Tribunal panel questions extent of disclosure made by Hochtief
HOCHTIEF Construction has been accused of failing to fully disclose anti-competitive practices in the construction industry during a Competition Tribunal hearing.
This followed Hochtief legal representative Marius Scholtz informing the tribunal yesterday of the company’s inability to find evidence of the payment of a R1 million fixed fee to losing bidders on the Durban undersea tunnel project, other than a payment to Aveng subsidiary Grinaker LTA, because these payments had been disguised and camouflaged in the company’s books.
But tribunal panel member Takalani Madima said he did not accept this explanation and would not support the consent agreement reached with the Competition Commission.
“I think full disclosure has not been made and we are being misled. If full disclosure has not been made, then maybe this agreement is premature,” he said.
Scholtz said Hochtief had indicated it would repay its share of the retained loser’s fee to the eThekwini municipality and it was to its advantage to find evidence that it had not retained the loser’s fee.
“That is a civil matter that is going to come. They are liable and have accepted liability to pay the loser’s fee back to the municipality because it was obviously not part of the true contract price,” he said.
The hearing was to confirm a provisional consent agreement between Hochtief and the commission in terms of which Hochtief agreed to pay a penalty of R1.9m for collusive tendering related to this project.
The project involved the construction of a new tunnel that carried pipelines to transfer the sewage generated by Durban to a wastewater treatment works at the Bluff.
Full disclosure has not been made and we are being misled [so] maybe this deal is premature.

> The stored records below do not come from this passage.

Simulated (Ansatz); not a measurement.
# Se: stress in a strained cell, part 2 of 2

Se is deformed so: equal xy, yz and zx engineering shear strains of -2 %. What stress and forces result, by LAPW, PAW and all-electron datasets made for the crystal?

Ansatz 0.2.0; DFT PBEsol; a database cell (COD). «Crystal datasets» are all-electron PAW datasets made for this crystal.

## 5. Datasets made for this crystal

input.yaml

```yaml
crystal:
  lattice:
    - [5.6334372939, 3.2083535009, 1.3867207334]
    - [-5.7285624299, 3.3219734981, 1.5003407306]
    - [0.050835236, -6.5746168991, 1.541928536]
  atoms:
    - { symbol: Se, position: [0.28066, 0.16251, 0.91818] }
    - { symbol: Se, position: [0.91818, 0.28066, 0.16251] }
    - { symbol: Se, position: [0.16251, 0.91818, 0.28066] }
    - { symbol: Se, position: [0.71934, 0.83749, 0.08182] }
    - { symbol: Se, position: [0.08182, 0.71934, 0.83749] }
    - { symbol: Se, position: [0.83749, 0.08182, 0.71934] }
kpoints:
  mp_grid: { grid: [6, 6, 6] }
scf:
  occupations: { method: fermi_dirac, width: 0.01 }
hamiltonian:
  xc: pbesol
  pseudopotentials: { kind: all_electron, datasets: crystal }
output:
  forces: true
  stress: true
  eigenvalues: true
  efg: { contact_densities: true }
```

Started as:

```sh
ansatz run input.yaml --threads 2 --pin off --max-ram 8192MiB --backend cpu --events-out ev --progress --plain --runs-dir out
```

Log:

The commission’s investigation revealed that in about February 2005 representatives of all the pre-qualified bidders for this project met and agreed to add a fixed margin of R3m to their bids and pay R1m to the losing bidders.
The Hochtief/Concor joint venture won the tender and Hochtief, the joint venture leader, paid the agreed sum to some losing bidders in 2006.
Andrei Wessels, the chairman of the tribunal panel hearing the case, said the panel could not confirm the agreement at this stage.
A letter was sent by the commission to Hochtief ’s attorneys after the hearing stating that the tribunal had directed, among other things, that Hochtief “must conduct a proper search to determine which ‘loser’s fee’ payments were made” and must consult current and past employees in this regard.
It said a senior employee of Hochtief must also explain in an affidavit how the search was conducted, who was consulted and the findings of the search.
The tribunal also ordered the commission to contact each of the respondents linked to this project to determine whether they had received a loser’s fee and, if so, the amount paid and the payment date.
Apart from the joint venture between Germany’s Hochtief and Concor, the pre-qualified bidders for the project were Stefanutti Stocks in a joint venture with Nishimatsu Construction; Dura Soletanche-Bachy in a joint venture with Group Five; and Grinaker LTA.
The tribunal confirmed yesterday a provisional consent agreement between the commission and Stefanutti Stocks related to this project and the Goedgevonden colliery project for Xstrata Coal. Stefanutti Stocks had agreed to pay a penalty of R55.8m for collusive tendering on these projects.
Martin Versfeld, Stefanutti Stocks’ legal representative, said the company did not admit to adding the R3m fixed margin to its bid or to receiving the R1m loser’s fee.